Having excellent taste, she loves chocolate and Guinness in a near-equal ratio, thus when I happened upon this recipe many, many months ago, I bookmarked it for the express purpose of making for her birthday. In the months since, she’s moved onto bigger better things – Full-time freelancing! Breaking even! Subverting the dominant paradigm! (fine, I added that) – this recipe has drilled such a hole in my bookmarks, I was unable to ignore it any longer, busting it out for the birthday of a friend who ended up stuck in the airport from LA and didn’t make back in time for Sunday night’s dinner party and a sampling of her cake, which as it turns out, we were more than capable of enjoying without her. [Is this sentence still on? Because, really, I feel no need to stop.]
Now, I’ve explained before that I’m not a huge fan of chocolate cakes as I think all that egg, flour and baking powder dilute the inherent charm of true chocolate, leaving you with things that taste “chocolatey” but are not that bite I crave, covet and occasionally dream about. But this cake is really fantastic. The beer gives it a richer, fuller, nuttier flavor while keeping it from leaning too heavily on the sweet side; the sour cream makes it an exceedingly moist cake that is neither mushy or unstructured, without requiring any additional basting, sealing or prayer to keep it on this side of the texture of stale cornbread; and the chocolate ganache on top with a hint of coffee is like the crowning third of the flavor trifecta. This cake kicks butt.
The original recipe, at least according to the numerous, amusing comments on Epicurious, makes a stunning amount of batter. I took several writers’ advice and halved it to fit in a bundt pan, and decided to replace their sort of odd frosting suggestion with a basic, failure-free ganache, the same that I had used for the orange-chocolate chunk cake. I reduced the recipe by one-quarter, remembering that it had made way too much, but even a 75 percent, it mostly puddled beneath the cooling rack, clearly begging for a swipe from our hungry fingers.
Chocolate Stout Cake
Adapted from the Barrington Brewery in Great Barrington, MA via Bon Appetit
This recipe was originally intended to make a layer cake of 3 8-inch rounds. Upon many reviewers’ suggestions, I halved it and it fit perfectly in a bundt pan. The halved amount is below, and the icing replaced with a simple ganache.
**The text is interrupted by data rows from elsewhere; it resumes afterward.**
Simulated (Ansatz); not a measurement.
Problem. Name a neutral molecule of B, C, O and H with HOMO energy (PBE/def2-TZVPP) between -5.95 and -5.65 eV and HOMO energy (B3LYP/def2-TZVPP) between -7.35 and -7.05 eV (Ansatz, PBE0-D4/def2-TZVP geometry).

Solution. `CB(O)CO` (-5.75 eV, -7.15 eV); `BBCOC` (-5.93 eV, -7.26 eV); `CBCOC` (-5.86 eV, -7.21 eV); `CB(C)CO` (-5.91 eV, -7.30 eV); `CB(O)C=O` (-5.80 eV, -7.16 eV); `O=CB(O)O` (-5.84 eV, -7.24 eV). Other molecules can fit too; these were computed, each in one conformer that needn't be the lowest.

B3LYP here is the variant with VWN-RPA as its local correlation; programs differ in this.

1 cup (235 ml) stout (such as Guinness)
1 cup (2 sticks, 8 ounces or 230 grams) unsalted butter
3/4 cup (65 grams) unsweetened cocoa powder (preferably Dutch-process)
2 cups (230 grams) all purpose flour
2 cups (400 grams) granulated sugar
1 1/2 teaspoons baking soda
3/4 teaspoon salt
2 large eggs
2/3 cup (160 grams) sour cream
6 ounces (170 grams) good semisweet chocolate chips
6 tablespoons (90 ml) heavy cream
3/4 teaspoon instant coffee granules
Preheat oven to 350°F. Butter or spray a bundt pan well; make sure you get in all of the nooks and crannies. (Some people even go so far as to brush the inside of their bundt pans with melted butter–you cannot be too careful!). Bring 1 cup stout and 1 cup butter to simmer in heavy large saucepan over medium heat. Add cocoa powder and whisk until mixture is smooth. Cool slightly.
Whisk flour, sugar, baking soda, and 3/4 teaspoon salt in large bowl to blend. Using electric mixer, beat eggs and sour cream in another large bowl to blend. Add stout-chocolate mixture to egg mixture and beat just to combine. Add flour mixture and beat briefly on slow speed. Using rubber spatula, fold batter until completely combined. Pour batter into prepared pan. Bake cake until tester inserted into center comes out clean, about 35 minutes. Transfer cake to rack; cool completely in the pan, then turn cake out onto rack for drizzling ganache.*
For the ganache, melt the chocolate, heavy cream, and coffee in the top of a double boiler over simmering water until smooth and warm, stirring occasionally. Drizzle over the top of cooled cake.
* Update 3/25/08: Previously, the instructions suggested that you cool the cake for only 10 minutes in the pan before flipping it out onto a cooling rack and cooling it the rest of the way. After several conversations with readers/test cooks who found that their cake stuck a little, awesome reader Susan tried to cool the cake completely in the pan before releasing it and nothing stuck. I agree that this might be a better way to go.